Extending a molecular system by adding auxiliary Drude particles yields the polarizable force field, $U = U_{\text{self}} + U_{\text{bond}} + U_{\text{elec}} + U_{\text{LJ}}$, where $U_{\text{self}}$ represents the atom-Drude harmonic bonds, $U_{\text{bond}}$ is the contribution from the bonded internal energy terms (bonds, angles, and dihedrals), $U_{\text{elec}}$ represents all Coulombic electrostatic interactions (atom-atom, atom-Drude, and Drude-Drude), and $U_{\text{LJ}}$ is the Lennard-Jones "12-6" interaction. The electrostatic interactions for the 1-2 and 1-3 nuclei pairs with their associated Drude particles are treated with shielding functions designed by Thole [5, 6]. The force constant $k_D$, which is assumed to be the same for all atoms without any loss of generality in the value of $\alpha$, is chosen such that the displacement $\vec{d}$ of the Drude particle remains much smaller than any interatomic distance, such that the resulting induced dipole $\vec{\mu}$ is almost equal to a point-dipole.
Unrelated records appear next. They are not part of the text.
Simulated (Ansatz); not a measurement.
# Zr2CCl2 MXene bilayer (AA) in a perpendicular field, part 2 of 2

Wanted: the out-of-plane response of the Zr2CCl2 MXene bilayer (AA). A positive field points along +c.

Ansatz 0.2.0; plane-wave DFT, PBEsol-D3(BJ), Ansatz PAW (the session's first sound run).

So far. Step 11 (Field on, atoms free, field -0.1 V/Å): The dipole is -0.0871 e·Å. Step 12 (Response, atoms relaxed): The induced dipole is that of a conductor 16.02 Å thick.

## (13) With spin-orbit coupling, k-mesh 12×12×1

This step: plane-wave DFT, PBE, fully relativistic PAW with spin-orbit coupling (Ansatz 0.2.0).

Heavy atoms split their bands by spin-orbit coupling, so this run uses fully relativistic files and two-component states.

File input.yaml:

The self-consistent field (SCF) regime of induced polarization is obtained by allowing the Drude particles to relax to their local energy minima for any given fixed configuration of nuclei in the system. However, this procedure is computationally prohibitive. It is much more efficient to instead approximate the SCF energy surface using an extended Lagrangian dynamics strategy in which the Drude particles are allowed to carry kinetic energy. The Drude oscillators are maintained with a thermostat at a low temperature $T^{\star}$, chosen sufficiently small to leave only a small amount of kinetic energy in the atom-Drude oscillators, yet sufficiently large to allow the oscillators to continuously readjust their configurations to the room-temperature motion of the nuclei.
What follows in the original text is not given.